Anathem - Neal Stephenson

  • Thoughts
    • It was very hard initially to understand the book because of the nature of vocabulary used; author inventing new words for things that exist in the Earth. First few chapters were very slow, often needing re-read to understand the contexts.
    • Once I started to understand the plotline as it progressed, I loved the chapters and characters. Based on the alternate fiction that closely resembles “Earth”, I loved every bits of it that touch upon different philosophical aspects of the world, existence and nature of things around. Sometimes it goes towards cosmic scale and other times quantum level. Some thought experiments are very interesting, particulaly when talking about bat-fly-worm.

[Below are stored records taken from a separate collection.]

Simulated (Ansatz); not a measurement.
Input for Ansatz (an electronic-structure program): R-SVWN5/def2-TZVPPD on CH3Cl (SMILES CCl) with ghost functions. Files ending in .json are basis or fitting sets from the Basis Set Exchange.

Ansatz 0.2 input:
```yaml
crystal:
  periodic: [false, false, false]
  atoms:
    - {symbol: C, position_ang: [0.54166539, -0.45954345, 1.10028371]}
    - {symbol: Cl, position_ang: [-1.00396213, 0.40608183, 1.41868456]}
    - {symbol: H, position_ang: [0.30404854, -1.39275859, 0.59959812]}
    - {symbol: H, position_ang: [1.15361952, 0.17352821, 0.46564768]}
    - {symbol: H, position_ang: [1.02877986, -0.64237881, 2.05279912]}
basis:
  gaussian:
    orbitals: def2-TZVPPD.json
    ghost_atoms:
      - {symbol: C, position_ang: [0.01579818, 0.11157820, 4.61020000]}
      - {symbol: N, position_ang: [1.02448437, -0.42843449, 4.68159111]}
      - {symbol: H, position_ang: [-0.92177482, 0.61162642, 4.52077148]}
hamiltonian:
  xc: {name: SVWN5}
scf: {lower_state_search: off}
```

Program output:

    • I had no idea eventually the storyline would converge around alien spaceship and parallel universe (polycosm). It took me by surprise and the ending also provides closure to that idea.
    • I think in all the book touches upon 2 distinct things: Objective Truth and Long-Term Thinking in a world distracted by noise and gadgets. And also no matter what: there exists things in the universe that are universal (eg: geometry).
      • The central philosophical conflict in the book is between two views:
        • The Procians (Rhetors): They believe truth is just a social construct. If you can talk people into believing something, it’s true. (This represents moral relativism or “fake news”).
        • The Halikaarnians (Incanters): They believe truth is objective and exists outside of us. Even if humans die out, the Pythagorean theorem is still true.